This long-standing tradition of holiday window displays dates back to the late 1800s when retailers started popping up in big cities across the States. Windows became crucial for these large retailers trying to compete against one another -- and it still is.
Merging a decorative display with merchandise, department stores today use their window displays to build foot traffic and boost sales, which can help combat competitors in the ecommerce space.
And with holiday shopping accounting for over 22 percent of annual sales for retailers in 2014, it’s no surprise that retailers go above and beyond with their window decor. As this number is only rising, the National Retail Foundation forecasts holiday sales to increase by 3.6 percent this year.
In the Big Apple department stores pull out all the stops to attract customers -- and rightfully so. As a major tourist hub, New York City had 58 million tourists in 2015, according to NYC & Company, an organization that promotes tourism in the five boroughs. This number is predicted to grow to 60 million this year, with 5 million expected between Thanksgiving and Christmas Day alone. Combine tourism with the holidays and retailers have their perfect scenario for booming sales.
Tiffany’s, Henry Bendel, Macy’s and others are known for their extravagant windows during the holiday season. But you don’t have to be a major retailer in a huge city to create talked-about holiday windows. Indeed, with some collaboration with other local retailers, your community can have a bustling holiday push of its own. You just may need a bit of inspiration from the big guys.
Check out the seven best holiday windows in the Big Apple and what you can learn from them.
Barneys gets into the holiday spirit this year by giving back. Focusing its windows on “Love, Peace and Joy,” the retailer partnered with celebrated artists from different backgrounds to produce compelling window displays. Visual and performance artist Nick Cave, contemporary artist Rob Pruitt, artist collective Studio Job, mixed media artist Ebony G. Patterson and Matt Stone of Comedy Central’s South Park took on the challenge of combining art with fashion, retail and technology through this long-standing tradition.

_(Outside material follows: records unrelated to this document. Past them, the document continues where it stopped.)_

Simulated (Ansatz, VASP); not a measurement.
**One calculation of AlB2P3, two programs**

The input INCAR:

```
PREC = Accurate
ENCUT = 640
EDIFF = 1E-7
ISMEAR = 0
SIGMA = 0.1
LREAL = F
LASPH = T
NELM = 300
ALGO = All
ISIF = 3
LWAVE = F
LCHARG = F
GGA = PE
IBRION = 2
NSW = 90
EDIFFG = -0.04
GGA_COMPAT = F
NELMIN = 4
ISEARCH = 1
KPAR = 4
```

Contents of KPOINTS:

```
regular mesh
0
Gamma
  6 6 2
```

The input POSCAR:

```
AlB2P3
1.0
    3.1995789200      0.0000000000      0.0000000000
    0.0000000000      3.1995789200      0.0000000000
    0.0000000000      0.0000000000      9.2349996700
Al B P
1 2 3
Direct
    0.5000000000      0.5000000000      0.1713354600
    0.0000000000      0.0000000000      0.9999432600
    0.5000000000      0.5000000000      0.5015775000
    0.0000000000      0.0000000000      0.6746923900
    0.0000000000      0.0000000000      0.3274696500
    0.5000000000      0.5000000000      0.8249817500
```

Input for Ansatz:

In one window, you’ll see smiling characters of South Park coming together with gifts and toys. In another, you’ll see a space filled with colorful mannequins and tropical shrubbery, where projected onto the mannequins are patterns and faces. Every window is different but they each embody the common theme of “Love, Peace and Joy.”
To spark conversation and awareness with passerbys, the company has launched the social campaign #LovePeaceJoyProject, asking audiences to share their happy moments and support charitable causes. For each social post, Barneys newly launched Barneys New York Foundation promises to donate $5 to celebrity comedian Amy Schumer’s STYLEFUND charity and athlete Russell Westbrook’s foundation.
Barneys creates conversation about its brand and efforts of giving back, while also engaging consumers and getting them to participate. Participation is key to brand building and getting consumers to pay attention and act.
Tiffany & Co. approaches the holidays with elegance and grace -- co-aligning with its reputation as a beautiful jewelry brand. Opening the holiday season with windows that depict a Tiffany New York Christmas, the company captures the charm of the city during the holidays, meanwhile incorporating its own take.
The displays feature scenarios around New York City -- a vignette of Rockefeller Center and its massive Christmas tree, the Manhattan skyline over the Hudson River, a picnic in Central Park with jewel-filled foods. Tiffany uses its traditional holiday windows to incorporate what its brand represents, as well as its products.
Each scenario is bedazzled in Tiffany jewels, or incorporates a product into the scene. By using its own products within the displays and by staying consistent with its brand through color scheme and the idea of luxury, the Tiffany windows are masterpieces of branding and storytelling.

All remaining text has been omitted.